Taksim Artillery Barracks in photos

Taksim Artillery Barracks in photos

ISTANBUL - Anatolia News Agency
Taksim Artillery Barracks in photos

The Taksim Artillery Barracks were built in 1806, during the reign of the Ottoman Sultan Selim III.

Turkish art historian Süleyman Faruk Göncüoğlu has revealed an archive of previously unseen photos of the Taksim Artillery Barracks (Taksim Topçu Kışlası) in Istanbul. The photos are from 1938, and there are more than 100,000 photos in the historian’s archive.

The Taksim Artillery Barracks were built in 1806, during the reign of the Ottoman Sultan Selim III. Its interior grounds were later transformed into Taksim Stadium in 1921 and became the first football stadium in Turkey, used by all major football clubs in the city, including Beşiktaş, Galatasaray and Fenerbahçe. The stadium was closed in 1939 and demolished in 1940, during the renovation of Taksim Square.

Göncüoğlu gave information about the building and how it developed over years, saying that during the Republican years, the work to make Istanbul suitable for a republic began. Construction work started in 1938.

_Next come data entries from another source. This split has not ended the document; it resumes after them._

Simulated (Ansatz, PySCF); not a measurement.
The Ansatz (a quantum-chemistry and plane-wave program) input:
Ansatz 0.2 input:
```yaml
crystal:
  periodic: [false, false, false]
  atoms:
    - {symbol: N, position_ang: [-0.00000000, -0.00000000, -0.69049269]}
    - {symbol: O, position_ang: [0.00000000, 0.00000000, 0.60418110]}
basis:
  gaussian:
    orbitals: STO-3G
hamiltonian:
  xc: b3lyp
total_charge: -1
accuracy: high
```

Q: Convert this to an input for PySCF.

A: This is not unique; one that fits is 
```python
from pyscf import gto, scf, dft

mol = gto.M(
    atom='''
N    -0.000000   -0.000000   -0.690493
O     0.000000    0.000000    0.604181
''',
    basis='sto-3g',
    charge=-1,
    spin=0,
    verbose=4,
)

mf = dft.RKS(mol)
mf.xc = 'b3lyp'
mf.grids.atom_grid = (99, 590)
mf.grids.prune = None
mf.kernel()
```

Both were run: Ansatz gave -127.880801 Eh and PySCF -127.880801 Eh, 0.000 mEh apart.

During the 1920s everyone was scared to go to the Taksim Artillery Barracks, Göncüoğlu said. “The building had some bitter moments. Then six-story buildings were built in Taksim after the 1920s and an elite segment of Istanbul began to live there.”

However, many extra buildings were built near the military barracks, and some were involved in drug trafficking cases.

Until the end of 1933, the artillery barracks were used as a place to process opium under government surveillance. Opium grown in Turkey and processed in the barracks was sent to America and Europe. Opium processing was banned in 1933 but continued illegally until 1937.

The era of Abdülhamid II

The Taksim Artillery Barracks also had a story about the Ottoman Sultan Abdülhamid II, Göncüoğlu said. April 24 and 25, 1908, many soldiers died there during the March 31 incidents.

In 1938 the government decided to demolish the building and make a park in its place. The aim was to make a park like the ones in Paris, added the historian.

“The park, called Gezi Park, was not like we see it today. It used to cover a very large area, which also has hotels such as the Ceylan and Hilton. It was a very important corner for Istanbul locals,” he said. “The area has been turned into a very banal and small park today that means nothing.”

The inner part of the barracks was the first stadium in Istanbul. “The Turkish National Football Team played its first match against Romania in this stadium on Oct. 26, 1923. The score was 2-2. Also, the first night match in Turkish football history was there on Sept. 9, 1933. It was between Fenerbahçe and Beyoğluspor, and Fenerbahçe won the match.”

According to Göncüoğlu, the Taksim Military Barracks should not be reestablished, “because the history there ended when the building was demolished. Trying to recover the history there again is meaningless.”